Last week the Danish government further extended the data available through their open data distributor, and announced some impressive resulting impact from already available data.
In 2012 the roadmap Good Basic Data for Everyone was launched, which set out to create an open national data infrastructure of the 5 core data sets used by all layers of government (maps, address, buildings, companies, people, see image). I attended the internal launch at the Ministry, and my colleague Marc contributed to the financial reasoning behind it (PDF 1, PDF 2). The roadmap ran until 2016, and a new plan is now in operation that builds on that first roadmap.
An illustration from the Danish 2012 road map showing how the 5 basic data registers correlate, and how maps are at its base.
Steadily data is added to those original 5 data sets, that increases the usability of the data. Last week all administrative geographic divisions were added (these are the geographic boundaries of municipalities, regions, 2200 parishes, jurisdictions, police districts, districts and zip-codes). This comes after last November’s addition of the place name register, and before coming May’s publication of the Danish address book. (The publication of the address database in 2002 was the original experience that ultimately led to the Basic Data program).
The primary goal of the Basic Data program has always been government efficiency, by ensuring all layers of government use the same core data. However the Danish government has also always recognised the societal and economic potential of that same data for citizens and companies, and therefore opening up the Basic Data registers as much as possible was also a key ingredient from the start. Interestingly the business case for the Basic Data program was only built on projected government savings, and those projections erred on the side of caution. Any additional savings realised by government entities would remain with them, so there was a financial incentive for government agencies to find additional uses for the Basic Data registers. External benefits from re-use were not part of the businesscase, as they were rightly seen as hard to predict and hard to measure, but were also estimated (again erring on the side of caution.) The projected savings for government were about 25 million Euro per year, and the project external benefits at some 65 million per year after completion of the system. Two years ago I transposed these Danish (as well as Dutch and other international) experiences with building an open national data infrastructure this way for the Swiss government, as part of a study with the FH Bern (PDF of some first insights presented at the 2016 Swiss open data conference in Lausanne).
Danish media this week reported new impact numbers from the geodata that has been made available. Geodata became freely available early 2013 as part of the Basic Data program. In 2017 the geodata saw over 6 billion requests for data, a 45% increase from 2016. Government research estimates the total gains in efficiency and productivity from using geodata for 2016 at some 470 million Euro (3.5 billion Danish Kroner). This is about 5 times the total of savings and benefits originally projected annually for the entire system back in 2012 (25 million savings, and 65 million in benefits).

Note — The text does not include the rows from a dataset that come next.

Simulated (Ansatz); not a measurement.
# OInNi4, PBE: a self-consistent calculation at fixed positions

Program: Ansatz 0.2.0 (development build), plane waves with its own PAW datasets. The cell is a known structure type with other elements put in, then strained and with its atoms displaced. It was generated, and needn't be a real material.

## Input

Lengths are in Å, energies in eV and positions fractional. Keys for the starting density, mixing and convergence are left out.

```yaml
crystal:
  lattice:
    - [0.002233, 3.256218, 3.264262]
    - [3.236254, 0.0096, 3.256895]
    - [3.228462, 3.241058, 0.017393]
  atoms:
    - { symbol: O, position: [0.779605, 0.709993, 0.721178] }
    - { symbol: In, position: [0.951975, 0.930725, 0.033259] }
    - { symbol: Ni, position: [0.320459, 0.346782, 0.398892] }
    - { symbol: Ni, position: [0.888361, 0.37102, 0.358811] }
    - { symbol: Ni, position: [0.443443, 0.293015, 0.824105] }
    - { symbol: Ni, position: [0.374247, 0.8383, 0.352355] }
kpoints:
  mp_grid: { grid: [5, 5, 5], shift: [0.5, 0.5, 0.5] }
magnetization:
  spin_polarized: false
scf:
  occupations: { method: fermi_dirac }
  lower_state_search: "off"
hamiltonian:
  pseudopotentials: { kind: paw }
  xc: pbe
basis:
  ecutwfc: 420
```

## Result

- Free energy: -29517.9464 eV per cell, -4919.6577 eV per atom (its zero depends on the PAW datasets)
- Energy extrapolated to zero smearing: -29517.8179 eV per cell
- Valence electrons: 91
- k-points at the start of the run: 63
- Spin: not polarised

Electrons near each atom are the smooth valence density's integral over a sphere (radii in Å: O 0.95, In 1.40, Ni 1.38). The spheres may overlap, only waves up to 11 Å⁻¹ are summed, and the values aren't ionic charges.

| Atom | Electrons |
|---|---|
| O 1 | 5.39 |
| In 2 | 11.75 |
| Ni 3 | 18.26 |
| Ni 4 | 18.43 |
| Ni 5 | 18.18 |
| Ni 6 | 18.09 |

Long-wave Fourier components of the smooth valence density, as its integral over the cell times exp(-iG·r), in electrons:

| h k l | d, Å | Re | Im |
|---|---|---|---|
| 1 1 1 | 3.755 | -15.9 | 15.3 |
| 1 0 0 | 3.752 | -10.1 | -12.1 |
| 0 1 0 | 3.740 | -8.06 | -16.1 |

It once again shows how there really is no rational case for selling government data, as the benefits that accrue from removing all access barriers will be much larger. This also means that government revenue will actually grow, as increased tax revenue will outstrip both lost revenue from data sales and costs of providing data. A timely and pertinent example from Denmark, now that I am researching the potential impact of open data for the Serbian government.